Move follows damning report exposing racist and misogynist behaviour at London Fire Brigade, reports Joe Talora, Local Democracy Reporter

Firefighters in London will be the first in the country to be issued with body-worn cameras following a damning report which found institutional racism and misogyny within the London Fire Brigade.

The report by former prosecutor Nazir Afzal, which included anonymous testimony from more than 2,000 staff members at the brigade, found shocking evidence of racist, homophobic and misogynistic bullying which left a “clear trail of psychological harm”.

One of the recommendations from the review was for firefighters to wear body-worn cameras during home visits, something which has been backed by MPs.
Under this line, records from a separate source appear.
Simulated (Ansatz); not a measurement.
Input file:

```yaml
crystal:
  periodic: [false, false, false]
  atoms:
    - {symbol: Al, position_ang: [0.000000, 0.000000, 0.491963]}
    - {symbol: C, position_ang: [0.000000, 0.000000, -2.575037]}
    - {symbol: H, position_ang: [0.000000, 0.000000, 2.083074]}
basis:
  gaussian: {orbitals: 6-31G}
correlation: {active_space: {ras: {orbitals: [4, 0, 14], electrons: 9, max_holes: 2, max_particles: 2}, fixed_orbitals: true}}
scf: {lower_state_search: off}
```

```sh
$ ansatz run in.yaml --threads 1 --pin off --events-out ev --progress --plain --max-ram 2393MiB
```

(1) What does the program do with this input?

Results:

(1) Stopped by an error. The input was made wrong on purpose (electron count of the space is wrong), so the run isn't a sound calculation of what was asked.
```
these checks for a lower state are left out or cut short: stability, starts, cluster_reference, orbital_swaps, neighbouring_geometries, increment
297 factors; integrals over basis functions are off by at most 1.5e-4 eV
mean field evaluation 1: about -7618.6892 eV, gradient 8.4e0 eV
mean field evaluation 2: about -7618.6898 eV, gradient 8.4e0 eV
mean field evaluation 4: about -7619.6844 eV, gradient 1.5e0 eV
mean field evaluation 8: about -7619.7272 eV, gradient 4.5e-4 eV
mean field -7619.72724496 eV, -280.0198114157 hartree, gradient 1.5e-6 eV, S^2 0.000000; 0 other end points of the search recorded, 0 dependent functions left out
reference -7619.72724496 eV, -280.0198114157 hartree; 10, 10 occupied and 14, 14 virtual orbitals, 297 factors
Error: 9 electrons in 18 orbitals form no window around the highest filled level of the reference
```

Speaking at a meeting of the London Assembly’s fire, resilience and emergency planning committee this week, London fire commissioner Andy Roe confirmed that work would “start immediately” to implement the report’s recommendations.

Roe said: “We have begun the procurement of body-worn cameras. We will be the first service in the country to issue body-worn cameras to our crews, both to protect them but also to ensure public safety and reassurance. Those are immediate changes, and that change has started now.”

In one shocking testimony featured in the report, an anonymous female firefighter said she tells her female friends “not to let male firefighters in the house” as they “go through women’s drawers looking for underwear and sex toys”. The firefighter said that cameras were the “only way” to stop such behaviour.

In addition to issuing firefighters with body-worn cameras, the London fire commissioner revealed that a five-year case review had begun this week, looking back at historic cases to “sense check all of those decisions that got made”.

Roe said: “If we still have people in the workforce – regardless of whether they’ve been through a process or not – who do not meet newly framed standards around gross misconduct, then they will be dismissed.”

He added that, unlike in the Metropolitan Police, there are no “significant legal barriers” to dismissing members of staff that have been found to have committed misconduct.